Mozambican President Samora Machel attended a surprise summit meeting here today with the leaders of Zimbabwe and Tanzania amid reports the latter two countries are considering providing more military backing to Mozambique.

A noncommittal statement was issued after the four-hour session between Machel, Zimbabwean Prime Minister Robert Mugabe and Tanzanian President Julius Nyerere. Western diplomats here said they believed the three leaders discussed military assistance for Machel in his struggle against insurgents of the Mozambique National Resistance movement.

The summit, held without advance notice, underscored the deteriorating situation in Mozambique, where Machel's Marxist government has been locked in a five-year struggle with the guerrilla organization. The MNR, backed until last year by the white-minority government of South Africa, has forces operating throughout Mozambique..

The rebels recently launched what an MNR spokesman in Lisbon, Portugal, described as a "final offensive" against the capital, Maputo. Although most analysts discount the movement's ability to capture major population centers, Machel last month told a rally in Maputo that the rebels were keeping Mozambique in a state of "partial asphyxiation" that might force him to close schools and factories and send workers to fight because "the survival of the nation was at stake."

Any further commitment of Zimbabwean or Tanzanian troops would be widely interpreted here as a blow to American diplomacy, which has sought to lessen outside military involvement throughout the region and to encourage warmer ties between South Africa and its black neighbors. Mugabe and Nyerere have been Africa's harshest critics of the Reagan administration's regional policy and have attacked a nonaggression accord between Mozambique and South Africa, athough they have refrained from publicly criticizing Machel.
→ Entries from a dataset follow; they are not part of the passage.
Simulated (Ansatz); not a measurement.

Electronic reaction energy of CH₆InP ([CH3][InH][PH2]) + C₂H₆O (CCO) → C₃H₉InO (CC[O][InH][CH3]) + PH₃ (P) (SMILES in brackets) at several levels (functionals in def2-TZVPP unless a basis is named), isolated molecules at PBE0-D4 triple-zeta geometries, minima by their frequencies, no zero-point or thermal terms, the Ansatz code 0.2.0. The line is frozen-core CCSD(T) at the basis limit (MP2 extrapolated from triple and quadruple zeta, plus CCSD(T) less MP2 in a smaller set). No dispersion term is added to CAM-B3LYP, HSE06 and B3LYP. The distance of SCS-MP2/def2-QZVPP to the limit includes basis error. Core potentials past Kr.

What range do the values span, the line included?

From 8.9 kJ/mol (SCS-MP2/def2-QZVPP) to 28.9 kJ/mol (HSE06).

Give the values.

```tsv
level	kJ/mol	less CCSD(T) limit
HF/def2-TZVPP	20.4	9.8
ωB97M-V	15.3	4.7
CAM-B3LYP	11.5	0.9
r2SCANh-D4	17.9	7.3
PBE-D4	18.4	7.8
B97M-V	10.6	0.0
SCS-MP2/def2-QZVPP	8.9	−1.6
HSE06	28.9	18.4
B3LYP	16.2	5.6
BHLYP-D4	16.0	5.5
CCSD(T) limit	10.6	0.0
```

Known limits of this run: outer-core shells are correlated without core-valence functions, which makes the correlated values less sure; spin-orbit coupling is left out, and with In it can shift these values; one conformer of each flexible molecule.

Mozambique signed the pact hoping South Africa would cease support for the MNR, but the movement has continued to flourish..

Machel has also pursued a policy of closer ties to the West in a search for foreign investment for his besieged economy and for support against the rebels. The Reagan administration has supplied $8 million in economic assistance, but an administration proposal to grant a token $1.1 million in military aid was shelved earlier this year because of opposition from conservative Senate Republicans..

Zimbabwe already deploys about 4,000 troops inside Mozambique to protect a railway, road and oil pipeline leading to Zimbabwe from the Mozambican port of Beira.

Tanzania has an undisclosed number of military advisers training and assisting Mozambican troops.

One plan discussed unofficially here would divide Mozambique into three security zones.